Item 2.      Acquisition or Disposition of Assets

Purchase of Fairview Plaza, Fairview Township, PA; Newport Plaza,
Howe Township, PA; Halifax Plaza, Halifax Township, PA

Pursuant to certain agreements, as filed herewith, for the sale/purchase of the
three captioned shopping center properties located near Harrisburg,
Pennsylvania, each anchored by a Giant supermarket, Cedar Income Fund
Partnership, L.P. (the "Operating Partnership") through certain newly-created
limited partnership entities, completed the purchase for the Fairview Plaza
property on January 10, 2003 and the Newport and Halifax Plaza properties on
February 6, 2003. The properties are held through an umbrella limited
partnership, Fairport Associates, L.P. (sometimes hereinafter referred to as
"Fairport"), in which a limited liability company (CIF-Fairport Associates, LLC,
sometimes hereinafter referred to as "CIF Entities") of which the Operating
Partnership is the sole member, is the sole general partner. Fairport
Associates, L.P., in turn, owns 99% as limited partner in Newport Plaza
Associates, L.P., Halifax Plaza Associates, L.P. and Fairview Plaza Associates,
L.P., each of which owns respectively, the Newport Plaza, Halifax Plaza and
Fairview Plaza shopping centers (sometimes hereinafter referred to as "Newport",
"Halifax" and "Fairview", respectively). The general partner (with a 1% general
partnership interest) of each of Newport Plaza Associates, L.P., Halifax Plaza
Associates, L.P. and Fairview Plaza Associates, L.P. is a single-purpose limited
liability company of which the Operating Partnership is the sole managing
member.

The seller of the Newport Plaza and Halifax Plaza properties was Caldwell
Development Company; the seller of the Fairview Plaza was Double M Development,
a Pennsylvania partnership, in which Mark Caldwell, the principal of Caldwell
Development Company, is also a general partner. The purchase of all three
properties was negotiated at the same time. All three properties were offered as
a package by the sellers. Accordingly, while the purchase of one property
(Fairview Plaza) closed prior to the other two, the purchase of all three
properties is being treated as a single related transaction for purposes of
reporting under Item 2 of Form 8-K.

The largest tenant at each of the three respective shopping centers is Giant
Food Stores, LLC, ("Giant") with a store of approximately 59,237 sq. ft. at
Fairview Plaza, 32,000 sq. ft. at Newport Plaza and 43,400 sq. ft. at Halifax
Plaza. The aggregate base rents and contributions to common area maintenance,
real estate taxes and insurance costs (and private sewer at Newport Plaza) for
Giant in the three properties is approximately $1,387,200 (including additional
rent of approximately $160,000 at Newport Plaza pursuant to exercise of a
certain building purchase option at closing, as further described below), which
amount represents approximately 61% of the total net income and contributions
toward expenses for the three properties. In the event Giant's credit is reduced
below BBB-, the interest rate "spread" for the loans on the Newport and Halifax
properties, as further described below, will be increased from 210 to 250 basis
points. In the event Giant should declare bankruptcy or should otherwise fail to
honor its leases, the loss of income and the costs of replacing such tenancies
and of redeveloping the respective premises for other tenants, plus lost rents
pending any such re-leasing and redevelopment, would require substantial
additional funds in excess of funds available to CIF-Fairport Associates, LLC,
or any of its affiliated ownership entities for the properties, or the Company
or Operating Partnership at this time.




Fairview Plaza is a 69,579 sq. ft. shopping center located on approximately 6.77
acres on Old York Road in Fairview Township, PA. The purchase price, exclusive
of closing costs and adjustments, was $8,000,000. Its tenants, in addition to a
59,237 sq. ft. Giant supermarket as mentioned above, include McDonald's, Subway,
Pennsylvania Liquor Control Board retail store, and a regional bank.

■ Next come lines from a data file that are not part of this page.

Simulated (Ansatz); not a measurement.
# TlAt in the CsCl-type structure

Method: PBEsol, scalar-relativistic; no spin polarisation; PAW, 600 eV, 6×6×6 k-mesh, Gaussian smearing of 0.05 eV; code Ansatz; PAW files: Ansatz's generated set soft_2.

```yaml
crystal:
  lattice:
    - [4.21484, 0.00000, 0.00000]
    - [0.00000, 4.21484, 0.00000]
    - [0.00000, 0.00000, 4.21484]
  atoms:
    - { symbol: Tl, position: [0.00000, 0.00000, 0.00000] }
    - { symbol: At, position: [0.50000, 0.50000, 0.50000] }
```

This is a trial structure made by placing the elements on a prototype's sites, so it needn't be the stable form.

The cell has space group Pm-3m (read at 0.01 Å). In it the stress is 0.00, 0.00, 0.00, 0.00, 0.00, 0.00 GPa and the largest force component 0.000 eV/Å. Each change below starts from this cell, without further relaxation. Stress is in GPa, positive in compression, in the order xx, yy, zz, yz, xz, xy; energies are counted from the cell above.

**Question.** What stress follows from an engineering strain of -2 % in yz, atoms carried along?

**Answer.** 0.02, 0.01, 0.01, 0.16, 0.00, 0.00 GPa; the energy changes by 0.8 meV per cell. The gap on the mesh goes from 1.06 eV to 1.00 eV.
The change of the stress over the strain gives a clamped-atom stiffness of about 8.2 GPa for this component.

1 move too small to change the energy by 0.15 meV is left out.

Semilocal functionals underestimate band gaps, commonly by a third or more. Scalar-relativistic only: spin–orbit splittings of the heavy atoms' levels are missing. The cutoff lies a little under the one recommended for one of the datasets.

Newport Plaza is a 66,789 sq. ft. shopping center located on approximately 12
acres on Route 34 in Howe Township, PA. The purchase price, exclusive of closing
costs and adjustments, was $4,780,000. Its tenants, in addition to a 43,400 sq.
ft. Giant supermarket as mentioned above, include a Rite Aid drug store,
McDonald's, Subway, Pennsylvania Liquor Control Board retail store, and a
regional bank.

Halifax Plaza is a 54,150 sq. ft. shopping center located on approximately 8.5
acres on Peters Mountain Road in Halifax Township, PA. The purchase price,
exclusive of closing costs and adjustments, was $5,240,000. Its tenants, in
addition to a 32,000 sq. ft. Giant supermarket as mentioned above, include a
Rite Aid drug store, McDonald's, Subway, Pennsylvania Liquor Control Board
retail store, and a regional bank.

The purchase of the Fairview Plaza property was funded in part by a first
mortgage from General Electric Capital Corporation in the amount of $6,080,000.
The loan is for a period of ten years, at an interest rate of 5.64%, with
amortization on a 30-year schedule. Annual debt service on the loan, including
both interest and amortization, is approximately $430,000. The loan is
prepayable only upon payment of a penalty equal essentially to the difference
between the interest cost/yield of the loan and the then-prevailing
lending/borrowing rates, discounted to then-present values, for the balance of
the term of the loan.

Repayment of the loan is with recourse only to the property, except that Cedar
Income Fund, Ltd. (the "Company") and the Operating Partnership, are
responsible, without limitation, for liability under the loan resulting from
fraud or willful misrepresentation, environmental matters, misappropriation of
proceeds or improper retention of certain funds within the possession of the
borrower.

The loans for all three properties require liquidity in the Company and the
Operating Partnership on a consolidated basis of not less than $1 million. The
loan on the Newport and Halifax properties require a combined net worth of not
less than $13 million including equity of the minority interests and limited
partner. (The Fairview property was a $5 million requirement).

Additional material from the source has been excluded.